Comment 9 for bug 1523031

Revision history for this message
Miguel Alejandro Cantu (miguel-cantu) wrote :

I think I'm running into this problem in my hyper-converged environment with two network nodes. This is ultimately effecting our network architecture in our production environment(we also see this behavior there). We keep seeing multiple router interfaces getting stuck at the "BUILD" state. I'm not sure if it's because l2pop is not sending that fdb entry, but right now I'm not spinning up any instances..just making networks and attaching them to routers. Is there a way I could check to see if this is a problem with a lack of an FDB entry right now?. In the meantime...I think it's safe to say that my problem is related to this bug.
Below is a summary of the relevant environment configurations in my environment.

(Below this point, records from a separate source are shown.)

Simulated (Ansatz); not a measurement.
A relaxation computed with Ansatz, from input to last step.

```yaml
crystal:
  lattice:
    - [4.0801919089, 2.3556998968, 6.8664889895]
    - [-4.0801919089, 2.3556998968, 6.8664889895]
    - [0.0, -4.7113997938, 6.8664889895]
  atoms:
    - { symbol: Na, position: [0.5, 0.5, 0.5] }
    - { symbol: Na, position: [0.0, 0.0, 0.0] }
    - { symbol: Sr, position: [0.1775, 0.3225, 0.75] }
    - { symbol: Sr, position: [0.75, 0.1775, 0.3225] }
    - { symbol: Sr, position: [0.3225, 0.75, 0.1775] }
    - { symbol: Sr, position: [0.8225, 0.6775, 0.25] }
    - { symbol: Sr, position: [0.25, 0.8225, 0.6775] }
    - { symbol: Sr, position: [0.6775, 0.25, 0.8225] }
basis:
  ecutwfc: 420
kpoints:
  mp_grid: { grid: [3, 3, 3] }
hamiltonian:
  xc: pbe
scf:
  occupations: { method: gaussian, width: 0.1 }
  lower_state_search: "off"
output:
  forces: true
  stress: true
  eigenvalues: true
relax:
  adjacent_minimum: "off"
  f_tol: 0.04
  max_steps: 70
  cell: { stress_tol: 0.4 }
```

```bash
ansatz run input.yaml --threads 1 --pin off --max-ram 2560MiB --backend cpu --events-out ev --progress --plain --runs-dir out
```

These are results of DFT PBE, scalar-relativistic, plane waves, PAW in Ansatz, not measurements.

Two network nodes with these configurations in l3_agent.ini:
# HA failover
ha_confs_path = /var/lib/neutron/ha_confs
ha_vrrp_advert_int = 2
ha_vrrp_auth_password = 498d3d5737ca7273167c8badee533e9f2cf18e4db30676450
ha_vrrp_auth_type = PASS
handle_internal_only_routers = False
send_arp_for_ha = 3

in plugins/ml2/ml2_conf.ini:
mechanism_drivers = linuxbridge,l2population
l2_population = True

in plugins/ml2/linuxbridge_agent.ini:
[linux_bridge]

physical_interface_mappings = flat:eth12,vlan:eth11

# Linux bridge agent VXLAN networks
[vxlan]

enable_vxlan = True
vxlan_group = 239.1.1.1
# VXLAN local tunnel endpoint
local_ip = 172.29.243.52
l2_population = True

# Agent
[agent]
prevent_arp_spoofing = False

# Security groups
[securitygroup]
firewall_driver = neutron.agent.linux.iptables_firewall.IptablesFirewallDriver
enable_security_group = True

Like stated above, when we create our private tenant networks, then attach them to the router, some of them stay in the BUILD state until we bounce them(bring them down, then back up). Sometimes, the router gateway interfaces stay in the BUILD state too. Bouncing the interface doesn't always bring it back up the first time. Sometimes we have to bounce it multiple times before it finally reports as being "ACTIVE".
Keep in mind this is in an environment with 10 or so subnets being created rapidly. We are creating a pair of routers and many subnets using Ansible. All of this is done within the span of 30 seconds. Maybe we are creating them too fast?

Anyway, maybe someone here could help me figure out a workaround for now? Unfortunately, this isn't acceptable for our production environment.

Many thanks, and if there is anything I can do to help out with this bug please hit me up in IRC.